A midrange model of Apple’s new iMac Pro comes with a massive 11 times as many bytes of electronic memory as the Apple II, the company’s first breakthrough computer.
Doesn’t sound all that impressive? We’re not just talking about a single Apple II unit. Instead, that figure refers to the sum total of all electronic memory ever installed on all 6 million Apple II computers ever built!
An amazing statistic about iMac Pro memory
The astonishing stat got dropped on Twitter by Bruce “Tog” Tognazzini, the legendary computer interface expert. Apple’s first applications software engineer, he worked at the company from 1978 through 1992.
My new iMac Pro, with 64 GB RAM and 4TB SSD has 11 times as many bytes of electronic memory as the Apple II, and by “Apple II,” I mean the total of all electronic memory ever installed in all six million Apple II computers ever made
— Bruce Tog Tognazzini (@asktog) January 4, 2018
Incidentally, those years coincide almost exactly with the time Apple manufactured Apple II computers, its third-longest-lasting product line (after the Macintosh and iPod). As we’ve written before in “Today in Apple history,” Apple debuted the first Apple II in 1977 and produced its last model in 1993, with several iterations in between.
Tog’s new iMac Pro boasts 64GB of RAM and a 4TB SSD, positioning it midway up the iMac Pro rankings. The base model features 32GB RAM. A fully kitted-out iMac Pro (which can cost up to $13,926.98) packs 128GB of 2666MHz DDR4 ECC memory.
The fact that decades of Moore’s law means that today’s top-end computers are a whole lot more powerful than the models of yesteryear is no great shock. What’s more shocking is how much the Apple II actually managed to do on between 4KB and 64KB of memory.
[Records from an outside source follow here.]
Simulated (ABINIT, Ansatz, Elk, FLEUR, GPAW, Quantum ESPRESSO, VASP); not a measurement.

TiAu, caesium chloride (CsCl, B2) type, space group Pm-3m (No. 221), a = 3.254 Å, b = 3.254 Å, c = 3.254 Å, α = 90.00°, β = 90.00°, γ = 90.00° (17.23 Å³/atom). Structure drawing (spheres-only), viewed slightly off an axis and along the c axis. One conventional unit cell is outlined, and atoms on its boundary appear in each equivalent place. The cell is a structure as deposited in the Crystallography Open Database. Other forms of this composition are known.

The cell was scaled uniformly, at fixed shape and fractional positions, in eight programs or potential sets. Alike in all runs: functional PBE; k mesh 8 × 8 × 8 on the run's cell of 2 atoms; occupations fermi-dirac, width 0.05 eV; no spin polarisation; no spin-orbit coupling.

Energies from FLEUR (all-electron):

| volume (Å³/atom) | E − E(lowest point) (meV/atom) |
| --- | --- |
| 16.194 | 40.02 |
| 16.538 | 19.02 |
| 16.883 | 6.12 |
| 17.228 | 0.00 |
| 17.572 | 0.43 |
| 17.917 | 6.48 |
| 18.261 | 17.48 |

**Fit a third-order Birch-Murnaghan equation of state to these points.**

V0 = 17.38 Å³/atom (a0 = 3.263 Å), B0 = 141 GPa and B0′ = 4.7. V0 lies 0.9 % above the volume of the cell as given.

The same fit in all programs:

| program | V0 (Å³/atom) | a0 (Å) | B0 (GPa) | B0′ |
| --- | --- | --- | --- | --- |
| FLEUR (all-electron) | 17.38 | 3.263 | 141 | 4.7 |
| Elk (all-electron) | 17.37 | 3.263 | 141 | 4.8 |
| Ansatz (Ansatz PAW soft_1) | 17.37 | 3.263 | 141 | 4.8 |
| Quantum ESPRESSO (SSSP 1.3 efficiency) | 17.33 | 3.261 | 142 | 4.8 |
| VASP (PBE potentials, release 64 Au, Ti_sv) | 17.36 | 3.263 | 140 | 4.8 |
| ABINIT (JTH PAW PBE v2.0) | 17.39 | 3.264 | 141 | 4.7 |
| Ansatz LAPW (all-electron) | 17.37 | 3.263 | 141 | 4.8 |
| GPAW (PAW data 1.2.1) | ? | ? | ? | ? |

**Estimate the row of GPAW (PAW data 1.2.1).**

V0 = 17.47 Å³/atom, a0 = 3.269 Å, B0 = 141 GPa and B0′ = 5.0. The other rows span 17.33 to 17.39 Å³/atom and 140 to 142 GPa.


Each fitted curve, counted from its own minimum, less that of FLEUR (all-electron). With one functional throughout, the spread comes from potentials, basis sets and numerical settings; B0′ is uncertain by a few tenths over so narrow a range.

Nonetheless, Tog’s observation really hammers home just how far things have come!
One response to “iMac Pro packs more memory than every Apple II computer ever built”
“What’s more shocking is how much the Apple II actually managed to do on between 4KB and 64KB of memory.”
As someone who developed for the Apple ][ back in the day, it’s even more impressive when you realize that much of that memory was reserved for other things. You had input buffers, low-res / text screen buffers. If you did anything with “hi-res” graphics, that occupied two 8K buffers. Basic was stored in ROM and was addressable as the upper 16K of the 64K stack. You had to resort to bank switching techniques to use the upper 16K of ram, etc. To code any sort of game that needed reasonable animation performance, you needed to code in 6502 assembly. Yeah… good times!